Please Give Me Strength!

How many times have you set up an account on line and had to think of a password? Your bank needs one, your email needs one, your Facebook account needs one. Passwords are everywhere: your bicycle D-Lock (no relation) requires a four-digit password. How many of you reuse the same password across different services to avoid having to remember too many passwords? Of course you never write these down, SMS them to yourself, email them to yourself, write them down on a scrap piece of paper, or share them with a parrot, do you? I’ll blog about password storage another time, just think on in the meantime about how vulnerable your passwords are.

For now, though, I want to focus on how secure your password is by looking at password strength. Password strength is an indication of how easy your password is to hack. You’re probably thinking it’ll never happen to you. Can you be that sure? Really? There are people out there just waiting to get their hands on you account details, to steal your money, to send loads of spam email originating from your actual account, to post embarrassing status updates and pictures on your Facebook account, to lock you out of your account. By way of confirmation of how easy it is to hack a password, have a look at the site http://howsecureismypassword.net/ (I wouldn’t recommend typing your actual password in, just in case) The site also tells you many people choose particular words as passwords. Yes, I was surprised that particular word was among the 300 most common ones chosen as a password!
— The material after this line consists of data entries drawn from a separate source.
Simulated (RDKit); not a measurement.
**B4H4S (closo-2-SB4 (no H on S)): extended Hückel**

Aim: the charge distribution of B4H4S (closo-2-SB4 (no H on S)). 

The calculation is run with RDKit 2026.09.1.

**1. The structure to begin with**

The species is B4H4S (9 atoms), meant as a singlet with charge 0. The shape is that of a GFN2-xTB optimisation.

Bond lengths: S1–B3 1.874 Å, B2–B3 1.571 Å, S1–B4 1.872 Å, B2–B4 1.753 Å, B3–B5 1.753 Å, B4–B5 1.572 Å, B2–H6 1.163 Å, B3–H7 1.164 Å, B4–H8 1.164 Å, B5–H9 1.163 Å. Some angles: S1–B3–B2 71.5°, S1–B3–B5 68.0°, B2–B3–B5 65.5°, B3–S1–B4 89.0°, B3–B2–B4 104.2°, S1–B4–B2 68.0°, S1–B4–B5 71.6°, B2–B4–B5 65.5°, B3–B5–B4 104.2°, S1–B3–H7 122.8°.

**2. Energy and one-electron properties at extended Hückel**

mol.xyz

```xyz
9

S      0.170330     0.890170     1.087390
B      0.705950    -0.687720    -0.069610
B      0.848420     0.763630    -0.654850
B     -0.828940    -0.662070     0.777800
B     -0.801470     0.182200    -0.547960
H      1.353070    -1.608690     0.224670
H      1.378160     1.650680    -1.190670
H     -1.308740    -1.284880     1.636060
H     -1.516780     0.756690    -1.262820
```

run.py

Back to the serious matter of securing your password, it is important that you choose a password that is strong. Some companies have a password policy — a topic of a future blog post — that forces you to choose a strong password. If your company does not have a policy, or the policy is not adequate, then you can strengthen your password by:

  • avoiding the use of words
  • using a mixture of upper case and lower case letters
  • using special characters and numbers
  • ensuring the length is at least 8 characters

We have come full circle, in that the more complicated your password is, the harder it will be to remember. Paddy can’t solve all your problems in one post 😉

The takeaway message from this blog is: don’t make it easy for the hackers — choose a strong password….Please!!